While the proceedings in that lawsuit were ongoing, an entity acting on behalf of respondent Lux Ithaca Holdings, LLC, the then-owner of the subject property, sought an area variance allowing construction of structures on the subject property that deviated from the lot coverage and setback requirements of the City of Ithaca Zoning Ordinance. Respondent City of Ithaca Board of Zoning Appeals (hereinafter BZA) granted the requested variance in October 2019, prompting petitioner to commence a CPLR article 78 proceeding against, among others, the BZA and Lux. The BZA granted a second area variance in February 2020 that accounted for changes made to the project design to ensure that the City of Ithaca Fire Department could access the subject property. Petitioner commenced a second CPLR article 78 proceeding challenging that determination. The BZA and Lux separately moved, in lieu of serving answers, to dismiss the petitions. In an October 2020 judgment, Supreme Court granted those motions.[FN1]

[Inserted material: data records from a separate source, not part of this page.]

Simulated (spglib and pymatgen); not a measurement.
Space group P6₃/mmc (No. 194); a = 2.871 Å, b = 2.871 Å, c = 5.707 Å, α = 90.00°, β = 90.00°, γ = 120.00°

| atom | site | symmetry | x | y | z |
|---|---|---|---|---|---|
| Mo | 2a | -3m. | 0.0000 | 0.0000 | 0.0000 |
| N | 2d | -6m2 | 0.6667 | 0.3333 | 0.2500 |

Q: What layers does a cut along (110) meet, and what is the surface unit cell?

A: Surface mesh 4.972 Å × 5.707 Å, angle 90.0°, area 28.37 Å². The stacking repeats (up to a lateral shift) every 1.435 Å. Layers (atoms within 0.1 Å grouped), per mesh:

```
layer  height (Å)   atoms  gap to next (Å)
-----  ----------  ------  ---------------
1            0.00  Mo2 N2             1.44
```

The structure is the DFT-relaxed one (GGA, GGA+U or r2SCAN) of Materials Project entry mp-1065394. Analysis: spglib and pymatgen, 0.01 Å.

Thereafter, the BZA granted a third area variance in [*2]April 2021 that also addressed lot coverage and setback requirements and was needed for a requested subdivision of the subject property and the issuance of a building permit. Petitioner commenced another CPLR article 78 proceeding to challenge that determination. Lux and two related entities, respondents Visum Development Group, LLC and Visum Development Holdings Corp. (hereinafter collectively referred to as respondents) moved to dismiss the petition in lieu of serving an answer, and the BZA separately moved for that relief. In an August 2021 judgment, Supreme Court granted those motions. Petitioner appeals from the October 2020 and August 2021 judgments and, upon its motion, we consolidated the two appeals in April 2022 (see 2022 NY Slip Op 64237[U] [3d Dept 2022]).

Respondents argue that, because the apartment complex on the subject property is now substantially complete, petitioners' challenges to the variances granted by the BZA are moot.[FN2] Although "the doctrine of mootness may be invoked where a change in circumstances prevents a court from rendering a decision that would effectively determine an actual controversy, where the change concerns the completion of construction," the completion itself is not dispositive since the constructed structure could still be demolished, and "courts must consider several factors, including whether the challengers sought preliminary injunctive relief or otherwise attempted to preserve the status quo to prevent construction from commencing or continuing during the pendency of the litigation" (Town of N. Elba v Grimditch, 131 AD3d 150, 156 [3d Dept 2015] [internal quotation marks, brackets and citation omitted], lvs denied 26 NY3d 903 [2015]; see Matter of Citineighbors Coalition of Historic Carnegie Hill v New York City Landmarks Preserv. Commn., 2 NY3d 727, 729 [2004]; Matter of Kowalczyk v Town of Amsterdam Zoning Bd. of Appeals, 95 AD3d 1475, 1477 [3d Dept 2012]). Other "[f]actors weighing against mootness may include whether a party proceeded in bad faith and without authority," whether "novel issues or public interests such as environmental concerns warrant continuing review," and whether "a challenged modification [in a property's use] is readily undone, without undue hardship" (Matter of Dreikausen v Zoning Bd. of Appeals of City of Long Beach, 98 NY2d 165, 173 [2002]; see Matter of Kopald v New York Pub. Serv. Commn., 204 AD3d 1108, 1109 [3d Dept 2022], lv dismissed and denied 39 NY3d 957 [2022]; Matter of City of Ithaca v New York State Dept. of Envtl. Conservation, 188 AD3d 1322, 1323-1324 [3d Dept 2020], lv denied 37 NY3d 906 [2021]).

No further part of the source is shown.